So, what do we do when the world comes crashing down? When skyscrapers fall? When mad men appease their merciless god with fear and death, a bloody worship and the praise of a mother’s agonizing grief?

Today our hearts are with the French. The chaos in those dark hours, made more terrifying by the light of the public venues in which they were enacted, must have been unimaginable. Lives of unique significance, irreplaceable value, have been lost. Countless families have been irreparably changed. For too many, innocence will inevitably give way to ideology. Joy will be overwhelmed by bitterness and hatred. Grief will incapacitate and drain some lives of any sense of purpose, of any belief in meaning. And none of us could blame any of them for such a depressing loss of perspective. Evil has that power.

Even before the smoke cleared, the disbelief and sadness, anxiety and a pious rage quickly brimmed over. Our shrinking world was beleaguered by a relentless media that streams the terror of a foreign creed and the smell of mass death into our quiet kitchens. It’s maddening and heartbreaking that this has happened again.

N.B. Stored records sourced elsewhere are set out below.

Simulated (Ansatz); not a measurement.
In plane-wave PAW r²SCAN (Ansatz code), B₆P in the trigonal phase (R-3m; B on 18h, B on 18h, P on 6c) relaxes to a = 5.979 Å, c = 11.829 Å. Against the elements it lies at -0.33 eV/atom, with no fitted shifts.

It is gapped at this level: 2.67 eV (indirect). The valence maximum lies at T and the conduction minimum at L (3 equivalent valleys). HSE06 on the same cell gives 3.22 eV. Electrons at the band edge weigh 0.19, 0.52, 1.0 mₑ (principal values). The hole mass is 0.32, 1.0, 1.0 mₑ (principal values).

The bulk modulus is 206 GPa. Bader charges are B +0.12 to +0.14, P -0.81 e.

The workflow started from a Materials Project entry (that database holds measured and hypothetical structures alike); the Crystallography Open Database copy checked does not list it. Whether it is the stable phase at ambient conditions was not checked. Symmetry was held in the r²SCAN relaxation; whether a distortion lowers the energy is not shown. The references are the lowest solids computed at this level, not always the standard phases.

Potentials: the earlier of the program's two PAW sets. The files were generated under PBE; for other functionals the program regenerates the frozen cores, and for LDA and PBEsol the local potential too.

I wish it were surprising.
     
From the very beginning we humans have found it confoundingly difficult to get along, to respect difference, to celebrate diversity. And from the very first family conflict, we’ve displayed a penchant for solving our problems the bloodiest way possible. Brothers or enemies, it makes no difference. Sticks and stones, guns and weapons of increasingly mass death have been our choice. We’ve always preferred revenge to reconciliation, response to resolution, umbrage to understanding, righteous anger to honest answer.
     
We repay pain with more pain. Death with more death. Misunderstanding with close-minded resolve. We call it a solution, but all we have to show for a couple thousand years of strong-armed justice is the inevitable result of strong armed “justice.”
     
Real justice is smart, not strong—it is right, not might. It has restoration as its end, not retribution. It seeks wisdom and a world view wider than our own as a means to peace. And shalom—not just the absence of war, but the presence of respect and wholeness for all, true peace—must be the goal.
     
Have I regressed to idealism, to the rhetoric of religious hope? No. That’s just the easy critique of the response of faith, which understands, where most people do not, that we have only two choices: more of the same, or something different.
     
More pain—or brave resolve.
     
Those who choose pain revel in it. “The blood of the martyrs is the seed of the church,” Tertullian wrote in the third century. It was inviolable truth then, and some things never change. Whatever offense these extremists hold against the West is imbued with the passion of religious orthodoxy. Those possessed of such a misguided view are clearly willing to kill and die for that belief, and they are not unlike the Apostle Paul whose passion inspired him to proclaim: “For me, to live is Christ, and to die is gain” (Philippians 1.21).
     
So, an answer to the senseless, ungodly tragedy in Paris, that only means more death, will only mean more death.
     
Tonight I will pray for France, and I will say “salam,” which is Arabic for “peace.” And I will pray for the wisdom of the political and religious leaders of this world. One day, one of them will have the courage to stand, to ask the real questions, to seek the honest answers, to put understanding before nationalism, common kindness before religious dogma, justice before judgment, and the world will be changed.
     
Until then, it will just be more of the same.